In [24], the author analyzed the relationship between damping ratio, overshoot, and response time, and generally selected $\zeta$ = 0.4–0.8; this paper selects $\zeta$ = 0.6. The attenuation coefficient $\tau$ represents the dynamic response of the controller, which is mainly determined by the system power level and switching frequency [25]. If $\tau$ is too large, the system response time will be longer. If $\tau$ is too small, the system response becomes faster, but the performance requirements of the system controller are too high, and system stability is reduced. At the same time, the selection of $\tau$ must satisfy the sliding mode existence condition (10) and the assumption condition (22). Here, the parameters were selected based on the restriction conditions of the parameter selection described above. Considering that the sliding mode control law contains L_f and C_f, and the parameters of L_f and C_f are smaller, for the dynamic response performance and stability of the system, the control parameters need to be enlarged by corresponding multiples. Based on these considerations, the sliding mode control parameters are selected as follows:

$$\alpha =6.6\times {10}^6, \beta =3\times {10}^{13}.$$

The parameters of the PI controller are designed based on the rated system parameters. Because the system parameters and reference values change under different working conditions, it is difficult for the designed PI controller to achieve the same optimization under different working conditions. However, it can be seen from the actual test results that the PI parameters were optimally designed to imitate an actual application; thus, they can be compared with the effect of the sliding mode controller.

The values of the system parameters are shown in Table 3.

4.2. Analysis of Simulation Result

4.2.1. Controller Performance

The reference voltage was set to 9 V. In order to verify the output voltage anti-offset ability of the UIO-SMC under mutual inductance changes and load mutations, an output voltage comparison experiment of PI control and SMC control was designed. The output voltage waveform of the system under sudden load changes is shown in Figure 3. As shown in Figure 3a, the load changes from 5 to 20 to 5 Ω, and the changing moments are at 0.02 and 0.04 s. As shown in Figure 3b, the mutual inductance changes from 17 to 32 to 17 μH, which corresponds to the change in vertical distance of the coil from 7 to 4 to 7 cm, and the time of change is 0.02 s and 0.04 s. It can be seen from the figure that the output voltage of the three control strategies can be stabilized at the reference voltage value, but the ripple size has a more obvious difference. The output voltage ripple based on UIO-SMC control is 80% less than that of PI control and SMC control.

When the load resistance changes, since ${\phi }_1(t)$ and ${\phi }_2(t)$ are parameters that include loads, the observer can observe their numerical changes. When the mutual inductance changes, according to Formula (5), the input voltage at the receiving end changes within the observation range of ${\phi }_2(t)$; thus, ${\phi }_1(t)$ does not change at this time, and ${\phi }_2(t)$ changes. It can be seen from Figure 4 that the observer proposed in this paper greatly reduces the initial error and shortens the time to converge to the true value.

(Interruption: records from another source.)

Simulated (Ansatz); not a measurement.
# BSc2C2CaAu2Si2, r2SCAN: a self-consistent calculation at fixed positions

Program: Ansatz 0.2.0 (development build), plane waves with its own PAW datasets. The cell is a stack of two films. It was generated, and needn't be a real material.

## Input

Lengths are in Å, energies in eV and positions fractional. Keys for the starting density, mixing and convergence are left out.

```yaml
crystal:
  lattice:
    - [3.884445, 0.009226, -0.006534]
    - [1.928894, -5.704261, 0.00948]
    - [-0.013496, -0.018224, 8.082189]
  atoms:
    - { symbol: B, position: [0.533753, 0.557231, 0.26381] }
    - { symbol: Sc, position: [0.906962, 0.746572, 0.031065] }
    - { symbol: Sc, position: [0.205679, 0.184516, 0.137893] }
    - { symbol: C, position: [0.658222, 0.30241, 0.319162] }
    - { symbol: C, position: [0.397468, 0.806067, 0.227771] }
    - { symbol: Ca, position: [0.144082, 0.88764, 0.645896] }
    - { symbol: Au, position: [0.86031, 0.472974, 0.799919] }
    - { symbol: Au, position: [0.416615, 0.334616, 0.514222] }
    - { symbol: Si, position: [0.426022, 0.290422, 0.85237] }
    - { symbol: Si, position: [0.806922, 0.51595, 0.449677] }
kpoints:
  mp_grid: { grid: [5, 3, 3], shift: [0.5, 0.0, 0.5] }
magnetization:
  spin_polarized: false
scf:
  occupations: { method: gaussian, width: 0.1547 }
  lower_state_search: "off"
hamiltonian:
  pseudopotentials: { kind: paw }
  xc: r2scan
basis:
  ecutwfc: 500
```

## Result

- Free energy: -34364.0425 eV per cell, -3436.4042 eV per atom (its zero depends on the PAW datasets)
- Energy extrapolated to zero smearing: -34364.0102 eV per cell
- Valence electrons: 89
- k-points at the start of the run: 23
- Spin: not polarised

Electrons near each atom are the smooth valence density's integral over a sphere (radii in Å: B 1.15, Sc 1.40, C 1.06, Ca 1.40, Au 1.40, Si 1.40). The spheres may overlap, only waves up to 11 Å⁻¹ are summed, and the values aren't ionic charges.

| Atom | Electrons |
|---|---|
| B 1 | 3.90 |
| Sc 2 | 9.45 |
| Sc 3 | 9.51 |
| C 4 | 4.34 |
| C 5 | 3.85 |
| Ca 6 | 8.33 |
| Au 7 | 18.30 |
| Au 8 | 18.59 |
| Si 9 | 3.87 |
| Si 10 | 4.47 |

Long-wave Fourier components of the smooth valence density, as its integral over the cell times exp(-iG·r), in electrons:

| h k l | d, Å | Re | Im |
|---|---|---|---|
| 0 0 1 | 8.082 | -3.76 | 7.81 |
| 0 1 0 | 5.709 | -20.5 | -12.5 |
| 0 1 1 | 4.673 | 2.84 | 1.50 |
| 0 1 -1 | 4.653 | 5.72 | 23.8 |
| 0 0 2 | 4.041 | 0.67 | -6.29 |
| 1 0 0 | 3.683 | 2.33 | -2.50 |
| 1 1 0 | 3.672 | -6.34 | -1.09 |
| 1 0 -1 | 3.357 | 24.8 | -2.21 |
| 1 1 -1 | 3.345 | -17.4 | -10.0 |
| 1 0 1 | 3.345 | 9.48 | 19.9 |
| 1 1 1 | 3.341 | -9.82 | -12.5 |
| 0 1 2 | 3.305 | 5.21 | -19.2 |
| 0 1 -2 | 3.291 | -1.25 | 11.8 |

The above simulation results show that the sliding mode controller based on the unknown input observer in the WPT system has strong anti-interference ability. The disturbance observer can accurately observe the disturbance and perform feedforward compensation for the sliding mode controller.

4.2.2. Observer Performance

In order to compare the UIO proposed in this paper, ESO¹³ and SMO¹⁶ are used in this section to observe disturbance ${\phi }_1(t)$. The experimental results are shown in Figure 5. It can be found that the proposed UIO has better observation performance than ESO and SMO. Comparing the performance of UIO and ESO, it can be seen that although ESO can observe system disturbances, compared with UIO, it has a larger initial observation error.

4.3. Analysis of Experimental Results

In order to verify the control method proposed in this paper, an experimental platform based on TMS320F28027DSP as the control core was built. The experimental setup is shown in Figure 6. In the load mutation experiment, the distance between the transmission coils was 7 cm. In the coil offset experiment, the load resistance was 5 Ω.

4.3.1. Coil Offset Experiments

The reference voltage was set to 9 V. In this paper, a coil offset experiment was designed to correspond to the change of mutual inductance in the simulation.

Figure 7 shows the changes in the mutual inductance of the coil under different vertical distances. The mutual inductance value of the coil in the picture was measured by the LCR method in an open loop [26]. Figure 8 shows the waveform of load output voltage u₀, load output current i₀, and secondary rectifier current i_s when the coil changes from a vertical distance of 7 to 4 cm and then back to 7 cm.

Figure 8a shows that the output voltage ripple of the sliding mode control added to the observer is smaller. This indicates that the chattering of the controller is suppressed.

4.3.2. Load Mutation Experiments

The experimental design load resistance changed from 5 to 20 to 5 Ω, and the experimental waveforms are shown in Figure 6. The response time of the control method proposed in this paper was 0.4 and 0.8 ms, the response time of the sliding mode control was 1 and 1.2 ms, and the response time of PI was 1.2 and 1.4 ms. Compared with the control method proposed in this paper, the response times of sliding mode and PI control were longer. It can be seen from Figure 9a that when the load changed to 5 Ω, the output voltage ripple of the proposed control method was smaller than that of SMC and PI control.

5. Conclusions

This paper proposes an integral sliding mode control method based on an unknown input observer. The unknown output observer is designed based on the first-order low-pass filter. The method achieves estimation and feedforward compensation of the secondary side resistance parameters and coil mutual inductance mismatch to give the system better anti-interference ability. At the same time, a prediction equation is added to the design of the unknown input observer. The initial observation error of the observer becomes smaller, and the time to converge to the true value becomes shorter. The observer is combined with an integral sliding mode controller. While integral saturation is effectively suppressed, the robustness of the controller is improved and the chattering of the controller is reduced. The designed observer proves that the error between the observed and true values can converge to zero. The stability of the observer is proven by Lyapunov’s theorem, and a brief comparison with ESO¹³ and SMO¹⁶ is made. The experimental results show that the robustness and dynamic performance of the proposed control method in WPT systems are better than those of traditional PI and sliding mode control. This method can be used to solve the disturbance problem caused by coil offset and load change during wireless charging of AGVs. In this paper, an uncontrolled rectifier bridge is selected at the rectifier side. In order to better integrate battery BMS management in the future, it can be changed as a semi-controlled or controllable full bridge to realize the regulation of power and efficiency under the condition of original anti-disturbance stable voltage output.